Today, only 12% of the British engineering workforce is female, yet women have played a significant role in the history of engineering which should not be forgotten within masculine industries like the automotive one.
This post reminds us of this, seen from the perspective of the Women’s Engineering Society (WES) a charity and professional network of female engineers, scientists and technologists.
WES started life after World War I in 1919 and the photograph is of a group of its early members in the 1930’s.
About the Women’s Engineering Society
WES’s early members were campaigners, hands on engineers, inventors, designers, electricians, pilots, managers and administrators. Many were from the better off industrial middle or upper classes, but the organisation’s work included those working on the shop floor, encouraging them into management, formal education and the usage of engineering innovations such as the introduction of electricity into the home.
Dorothée Pullinger set up a factory in the West of Scotland to manufacture the Galloway Car, designed and built for women by women, which was initially very successful, issuing around 4000 cars until the economic crash of the later 1920s forced its closure. Her apprenticeship for women was two years shorter than the one usually served by men as she believed women learnt faster.
Margaret Partridge set up apprentice schemes for women, trained and encouraged women in ways to not only reduce domestic burdens but also to free up women’s time for leisure as well as opportunities to learn or work.

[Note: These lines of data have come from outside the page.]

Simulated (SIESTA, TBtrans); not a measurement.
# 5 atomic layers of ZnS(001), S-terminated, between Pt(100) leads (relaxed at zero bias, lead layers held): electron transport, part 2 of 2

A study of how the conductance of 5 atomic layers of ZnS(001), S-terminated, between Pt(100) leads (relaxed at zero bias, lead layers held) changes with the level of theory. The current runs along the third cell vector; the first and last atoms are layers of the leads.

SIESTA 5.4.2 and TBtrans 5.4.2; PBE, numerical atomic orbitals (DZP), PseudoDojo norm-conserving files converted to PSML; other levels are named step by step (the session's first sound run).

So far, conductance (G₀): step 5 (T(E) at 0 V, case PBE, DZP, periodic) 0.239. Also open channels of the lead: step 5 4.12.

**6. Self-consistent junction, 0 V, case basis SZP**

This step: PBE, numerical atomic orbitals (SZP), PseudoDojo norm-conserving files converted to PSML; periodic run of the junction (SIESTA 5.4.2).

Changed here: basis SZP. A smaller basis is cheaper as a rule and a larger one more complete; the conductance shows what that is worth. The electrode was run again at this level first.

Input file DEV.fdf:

In 1934, Miss Jeanie Dicks, another WES member, secured the contract for the first electrification of Winchester Cathedral.
Laura Annie Willson was one of seven founding members of WES, a suffragette and a trade union organiser who was imprisoned twice for her political activities. During the First World War she managed the women’s section of her husband’s lathe factory as part of the war effort, was the first female member of the Federation of House Builders and built housing estates for workers equipped with the latest electricity and gas technologies.
Many of WES’s early members played a significant part in the aeronautical industries, working as designers, engineers and pilots in the 1920s and 1930s, transferring their skills into war work in WWII.
Amy Johnson was the most famous WES member (and WES President 1933-4). She was renowned for her adventures as a pilot, was also a qualified engineer and worked hard to encourage and inspire other women to join industry and become qualified.
Pauline Gower and Dorothy Spicer were just two of these pilots and engineers, Dorothy becoming the first person to hold all 4 different types of aeronautic licenses. They worked in partnership giving hundreds of flying demonstrations across Britain, and later running an air taxi service, before joining the war effort in WWII. Pauline established the women’s branch of the Air Transport Auxiliary, effectively becoming Amy Johnson’s boss.
Beatrice ‘Tilly’ Shilling, originally one of Margaret Partridge’s apprentices, went on to invent an adaptation to Spitfire and Merlin engines (nicknamed Miss Shilling’s Orifice by the RAF) which stopped the engines flooding during manoeuvres, preventing the aircraft from crashing.
This is thought to have played a significant role in Britain’s ability to win the Battle of Britain, yet she is only known to subject specialists, rather than being a famous name with films inspired by her work as happened to many male engineers of the era.
How Male Mentors Can Help Women In Engineering
WES’s work in improving the rights of women in the workplace would have been impossible without male allies such as Sir Charles Parsons, inventor of the turbine engine, who were able to use their social standing and personal experience to make the case for women being a positive addition to the engineering workforce.
Sir Charles’s son and heir was called up in WWI and died near Ypres in 1916, so his daughter Rachel Parsons was brought into run parts of the family business, developing the experience and knowledge which gave her the skills and contacts essential in her role as the first president of WES. Her mother, Lady Katherine Parsons, then became the second president.
Both women used their social position, engineering skills and hands on experience of managing industrial works for the benefit of WES members and other women in the engineering and manufacturing workplaces.